Discussion in 'Football Talk' started by Big Poppa, Nov 7, 2017.

  1. Big Poppa

    Big Poppa Well-Known Member Trusted

    Ok so I appreciate that this may be a difficult subject but I think it's an important one and would ask for sensible discussion only.

    In November 2016 a study compiled by the Sports People's Think Tank with help from Loughborough University and anti-racism group the Fare Network was published.

    It found that although at least a quarter of all professional footballers in England are black, only 17 of the 92 clubs from the top 4 divisions in England had a BAME coach in a senior role. Not a manager, but a coach. Only three were managers, Chris Hughton, Jimmy Floyd Hasselbaink and Keith Curle.

    Hasselbaink has since been sacked by QPR, leaving just two.

    There are many black ex-professionals such as Sol Campbell who have spoken out about the difficulty of getting interviews despite being far better qualified than some who were hired.

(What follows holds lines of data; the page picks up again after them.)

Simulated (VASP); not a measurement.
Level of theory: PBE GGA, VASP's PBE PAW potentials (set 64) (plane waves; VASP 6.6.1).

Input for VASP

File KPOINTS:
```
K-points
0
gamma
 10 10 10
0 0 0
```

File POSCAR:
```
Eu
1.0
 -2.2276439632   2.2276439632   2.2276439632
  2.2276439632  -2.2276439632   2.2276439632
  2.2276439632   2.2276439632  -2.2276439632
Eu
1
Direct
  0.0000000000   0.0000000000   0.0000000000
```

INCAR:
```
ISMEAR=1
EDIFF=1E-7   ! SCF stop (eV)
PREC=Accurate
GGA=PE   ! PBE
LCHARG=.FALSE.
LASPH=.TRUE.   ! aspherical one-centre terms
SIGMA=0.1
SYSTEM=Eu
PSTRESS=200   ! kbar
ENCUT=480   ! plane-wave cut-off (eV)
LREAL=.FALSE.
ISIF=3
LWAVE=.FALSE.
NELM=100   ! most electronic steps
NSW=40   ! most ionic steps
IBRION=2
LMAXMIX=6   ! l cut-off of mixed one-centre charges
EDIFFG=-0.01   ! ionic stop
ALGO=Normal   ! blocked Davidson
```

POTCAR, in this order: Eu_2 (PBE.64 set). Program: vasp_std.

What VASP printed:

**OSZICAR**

    You also have the example of David Moyes, someone who has failed badly in his last two jobs but was quickly able to walk into a Premier League job - yet someone like Clarence Seedorf who won the CL with 3 different teams as a player, was one of the best players of his generation, has all his coaching badges and has a brilliant understanding of the game can't even get a job at Oldham Athletic.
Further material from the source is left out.